Skip to main content

Mike Florio Lays Out Why Packers Won't Trade Aaron Rodgers This Offseason

Quarterbacks Aaron Rodgers and Jordan Love during a Green Bay Packers practice.

ASHWAUBENON, WISCONSIN - AUGUST 17: Aaron Rodgers #12 of the Green Bay Packers stands with Jordan Love #10 during training camp at Ray Nitschke Field on August 17, 2020 in Ashwaubenon, Wisconsin. (Photo by Stacy Revere/Getty Images)

There's reason to think that both Aaron Rodgers and the Green Bay Packers have some leverage in their ongoing stalemate. As Colin Cowherd laid out earlier, Rodgers can sit back and let the Packers enjoy the Jordan Love experience, betting that the second-year player hasn't taken a giant leap forward since being relegated to the third string last year.

Ultimately, the Packers want Rodgers, the reigning league MVP, back under center. If he goes through with skipping the offseason and missing the season, the team doesn't have much incentive to deal him this offseason.

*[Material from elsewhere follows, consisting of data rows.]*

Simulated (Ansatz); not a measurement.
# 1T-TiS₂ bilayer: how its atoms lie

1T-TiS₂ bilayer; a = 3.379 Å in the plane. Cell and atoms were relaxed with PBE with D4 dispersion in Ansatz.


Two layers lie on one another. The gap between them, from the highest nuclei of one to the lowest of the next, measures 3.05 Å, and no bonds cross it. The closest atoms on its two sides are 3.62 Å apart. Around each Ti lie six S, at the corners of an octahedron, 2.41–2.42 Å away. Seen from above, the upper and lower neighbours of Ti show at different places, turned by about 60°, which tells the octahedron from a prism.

A deal before the 2021 NFL Draft, when they could have fielded offers for a top five pick and more, might've made some sense. Now, any centerpiece draft picks won't come until 2022, and the team will want to know how early those picks will be, and what the 2022 NFL Draft will look like first. If Rodgers sits out the team will also free up a ton of salary cap room. They might be able to rebuild on the fly if they call Rodgers' bluff and he goes through with sitting out.

"If they call his bluff and he shows up for 2021, problem solved (at least until 2022). If they call his bluff and he’s not bluffing, he’ll skip the full season — and the Packers would gain up to $35 million in cash and cap space," ProFootballTalk's Mike Florio writes. There are more huge reasons to push out any deal: the market for Rodgers will be bigger in 2022, ahead of the NFL Draft, than it is right now, when there are only a few teams that may be in a position to scramble to put together a package to land him.

The downside, as Florio points out, is that the team won't get help for 2021, though that may not really be a huge deal. The team probably won't be super competitive with Jordan Love under center, and if they are, they probably won the stalemate here. Getting a high draft pick, and then either having Rodgers back or dealing him for even more draft capital, and enough cap space to add a few major players, is not a bad consolation prize.

Given that: (1) they’ll quite possibly get more picks if they wait; (2) Rodgers quite possibly will show up and play; and (3) they’ll realize up to $35 million in cash and cap savings if he doesn’t show up, this one is a no-brainer: The Packers should refuse to trade Rodgers until March 2022 at the earliest, and they should let him choose to play in 2021 or to give up a year of football and up to $35 million.

Ultimately, the Green Bay Packers and their fans want Aaron Rodgers back in uniform this fall for another run at the Super Bowl, but there is a path for the team to get a decent outcome here even if he has played his last snap in green and gold.